The rise of Israel's pious warriors
Some rabbis say soldiers should ignore orders to evacuate Gaza.
BEIT YATIR, WEST BANK
Inside a stone citadel atop a panoramic hilltop, prospective Israeli soldiers at the Beit Yatir religious military prep school consult the Talmud on whether they should follow orders to evacuate settlements in the Gaza Strip and the West Bank.
"In the Bible they have the same problem," says principal Moshe Hager, retelling the story of one of King David's generals who ignored an order to put down a rebellion and was executed for it. "We are speaking about these problems all the time."
When Mr. Hager's pupils are drafted into the army later this year, they may well find themselves caught in a firestorm that pits faith against fidelity to the army. If Prime Minister Ariel Sharon orders the military to carry out the withdrawal, it will be challenged by the rulings of some revered rabbis who say that observant soldiers must disobey a directive to dismantle settlements.
As recently as a decade ago, the predicament would have affected a tiny fraction of Israel's combat soldiers. But with the success of prep schools like Beit Yatir, there's been a dramatic increase in the percentage of religious soldiers taking up frontline assignments and joining the officer corps.
Hager founded Beit Yatir 14 years ago to help observant high school graduates better integrate into an Israeli military, which was seen as secularizing institution. By combining a year of Jewish text instruction with physical workouts, schools like Beit Yatir aspired to equip pupils with the moral and physical tools to serve alongside the sons of Israel's secular kibbutz farming collectives who dominated the army's combat units.
Though the army says it doesn't keep count, observers say "national religious" soldiers account for about one-fourth of combat soldiers and one-third of the junior commanders - numbers well beyond their 15 percent representation within Israel's general population.
"It's not that all the army is religious and the kibbutzniks have left, but it is a change that the army has to take into account," says Amos Harel, a military correspondent for the newspaper Haaretz.

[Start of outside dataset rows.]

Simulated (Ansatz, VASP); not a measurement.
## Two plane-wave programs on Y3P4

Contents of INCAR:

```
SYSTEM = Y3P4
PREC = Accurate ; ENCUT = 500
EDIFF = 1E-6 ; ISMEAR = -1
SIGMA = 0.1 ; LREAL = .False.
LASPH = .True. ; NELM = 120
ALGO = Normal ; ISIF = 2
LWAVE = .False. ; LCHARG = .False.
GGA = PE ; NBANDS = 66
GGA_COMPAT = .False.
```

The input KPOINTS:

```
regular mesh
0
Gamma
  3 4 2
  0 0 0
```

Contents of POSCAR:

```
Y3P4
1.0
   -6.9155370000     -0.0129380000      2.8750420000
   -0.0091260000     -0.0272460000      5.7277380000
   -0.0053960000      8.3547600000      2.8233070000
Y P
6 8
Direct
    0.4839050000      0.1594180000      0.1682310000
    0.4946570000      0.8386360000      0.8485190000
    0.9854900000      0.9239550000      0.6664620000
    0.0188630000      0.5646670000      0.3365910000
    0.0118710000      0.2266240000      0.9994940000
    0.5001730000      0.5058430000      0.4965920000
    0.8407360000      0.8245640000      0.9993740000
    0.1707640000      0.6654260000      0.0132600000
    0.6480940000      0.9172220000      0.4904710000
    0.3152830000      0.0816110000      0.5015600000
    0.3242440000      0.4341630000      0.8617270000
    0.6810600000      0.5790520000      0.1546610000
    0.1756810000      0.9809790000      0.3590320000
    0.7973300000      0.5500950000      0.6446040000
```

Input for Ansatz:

Settler leaders appeared to take advantage of that shift when the Yesha Council, an umbrella group representing Jewish communities in the West Bank and Gaza, recently warned of a crisis of insubordination if Mr. Sharon orders the dismantling of Jewish settlements without a national referendum. While the Yesha Council condemns insubordination, a fringe group said this month that it has collected thousands of signatures from so-called "refuseniks."
"According to the Torah, Israel is forbidden to relinquish territories," says Asher Ben Yosef, a reserve soldier who signed the petition. "Maybe I will go to jail ... but I'll be happy that I did something on behalf of the land of Israel."
An army spokeswoman, Brig. Gen. Ruth Yaron, predicts the number of right-wing dissenters would be "marginal." But in a sign that it may be worried about a rash of insubordination, the army said Tuesday that it plans to disband units made up exclusively of graduates of special "hesder" yeshivas - programs that allow observant soldiers to serve in segregated religious units for a shortened tour of duty. The army denies any correlation.
Some soldiers admit that they're on the fence. Yossi Hazan, a 34-year-old rabbi and reserve paratrooper, says he instructs pupils at Beit Yatir because instilling an appreciation of the biblical land and Torah helps make better soldiers. An evacuation order, however, would trigger a dilemma between his allegiance to the military and a desire to avoid an internecine conflict.
"These two values clash," he says. "I, myself, don't know what I would do."
About 75 pupils study at Beit Yatir, one of 14 religious prep schools that feed some 1,000 soldiers a year into the army's regular force of 185,000. Most sign up for elite infantry units. In the 1960s and 70s, observant soldiers were exceedingly rare in such outfits. Though Israelis revered combat soldiers, religious youths usually preferred studying in yeshiva seminaries rather than joining the overwhelmingly secular commando forces.
That began to change in the 1980s as a vanguard of right-wing religious settlers led the expansion of Israeli communities in the West Bank and Gaza Strip. The opening of the religious prep schools in the 1990s answered a growing demand among observant Jews to serve in elite units and coincided with the promotion of Israel's first observant general.
When Bentsion Gruber began attending army conferences for reserve commanders a decade ago, he and one other religious officer would search for a prayer service in surrounding hotels. Now, some 40 percent of participants are observant, enough for three separate prayer quorums. "The army used to be the social elite, and the religious were in other places," he says. "When the elite moved to business, the religious moved into the army."
Mr. Gruber, an outspoken critic of the right-wing "refuseniks," worries about a possible rift between the military and religious soldiers. "The army will say, 'OK, we understand, you're educating a fifth column. You are educating people who say on one hand they're listening to the army and on the other hand say they are listening to the rabbis,'" he says. "[The prep schools] are in a trap. They're talking out of both sides of their mouth."
Back in an office decorated with pictures of rabbis and army generals, Hager summarizes his Bible lesson on disobeying orders.
"There are two legitimate opinions," he says, citing conflicting commentary from the Jewish medieval philosopher Maimonides and a 19th-century Lithuanian rabbinic scholar that supports the refuseniks and the army, respectively.
But when pressed about what he would do if he were called up to aid the evacuation, Hager is unequivocal. Instead of heeding the order, he plans to stand with the Gaza settlers resisting the army. "I will be [there]," he says.